Most members will know that Jack Chapman, our Chairman until April 2012,
died on 3 October. A separate notice added to the October Newsletter
promised this appreciation of his services to the Society and to the
wider community. It is based on a eulogy written and delivered by Mike
Cook at Jack's funeral on 15 October, together with information from
other friends and colleagues.
Jack was very much a Mancunian in many ways; his upbringing as a barber's
son in Collyhurst, a suburb two miles to the north of the city centre,
was in the 1930s very tough. He was selected for the great Manchester
Grammar School; that must have been a trauma, to travel across the city
some four miles to a giant of a school with well over a thousand pupils.
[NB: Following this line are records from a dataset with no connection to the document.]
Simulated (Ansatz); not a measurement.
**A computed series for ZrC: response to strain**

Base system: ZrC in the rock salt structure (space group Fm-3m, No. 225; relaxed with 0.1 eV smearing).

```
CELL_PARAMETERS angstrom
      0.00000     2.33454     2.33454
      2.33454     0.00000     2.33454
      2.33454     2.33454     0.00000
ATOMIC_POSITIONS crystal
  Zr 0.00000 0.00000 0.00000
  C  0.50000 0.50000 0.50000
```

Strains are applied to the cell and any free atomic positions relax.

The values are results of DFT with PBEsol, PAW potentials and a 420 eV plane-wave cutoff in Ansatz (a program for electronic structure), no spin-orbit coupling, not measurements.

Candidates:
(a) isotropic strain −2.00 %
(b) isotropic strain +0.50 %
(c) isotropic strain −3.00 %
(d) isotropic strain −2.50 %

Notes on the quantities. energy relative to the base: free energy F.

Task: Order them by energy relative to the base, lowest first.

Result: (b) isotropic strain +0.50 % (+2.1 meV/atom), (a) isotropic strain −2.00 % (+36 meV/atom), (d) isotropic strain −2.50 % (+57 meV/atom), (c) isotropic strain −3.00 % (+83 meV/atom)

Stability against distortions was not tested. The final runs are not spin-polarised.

At 18 he was conscripted into the RAF and was trained as a radar
technician. He spent most of his service time in Ulster which even then was
hazardous. After his economics degree at the London School of Economics he
started teaching in Higher Education. He thought he was going to stay in
London so he and Ann bought half a house with a friend. It's interesting
that a new graduate in his early teaching career could afford to buy a
house in Highgate!
In late 1969 he was appointed Head of Liberal Studies at the then
Civic College. Later he became Head of the Department of General
and Pre-Vocational Education. This involved setting up courses for
Youth and Adult Training in co-operation with the Manpower Services
Commission. Further, he organised the Office of European Relationships at
the Civic College and was responsible for exchange programmes, particularly
with Czechoslovakia. He was also involved in trade union affairs, becoming
Chairman of the College branch of the National Association of Teachers
in Further Education,
He became a Magistrate on the Ipswich Bench in 1971 where he continued
for 32 years. In addition to regular Bench sittings he was elected on
to various committees and appropriately was responsible for the training
and continuing education of magistrates. Retirement from the college in
1992 gave Jack and Ann time for travel but this was soon cut short by
the tragic early death of Ann.
As Chairman of The Ipswich Society, Jack ensured that it should be
concerned with every aspect of the overall development of the town. He
formed good relationships with, but firmly independent of, the Borough
Council. He held close discussions with IBC's Chief Executives, James
Hehir and latterly Russell Williams, which were helpful to all. He was a
member, then Chair, of the Waterfront Steering Committee and Partnership
during the important years of the Waterfront's development.
Delegation was one of Jack's great skills. Not for nothing was he a
life-long Fabian, a society named after the Roman general renowned for
wearing out his opponents by small repeated attacks to victory. Thus one
could say that whilst Jack had no big works to his name his was a work
of gradualism to improve life for all. In that, he was successful in many
largely unsung respects.
P.S. Jack was very fond of the dock and the river. Even so it was a pleasant
surprise to learn that he had set aside money for friends and colleagues to
enjoy a river trip in his memory as far as Felixstowe docks on the Orwell
Lady. Organised by his son Daniel and daughter Kate. this took place on
9 November when some fifty people were entertained by a jazz band and
enjoyed excellent food and drinks and, of course, good conversation.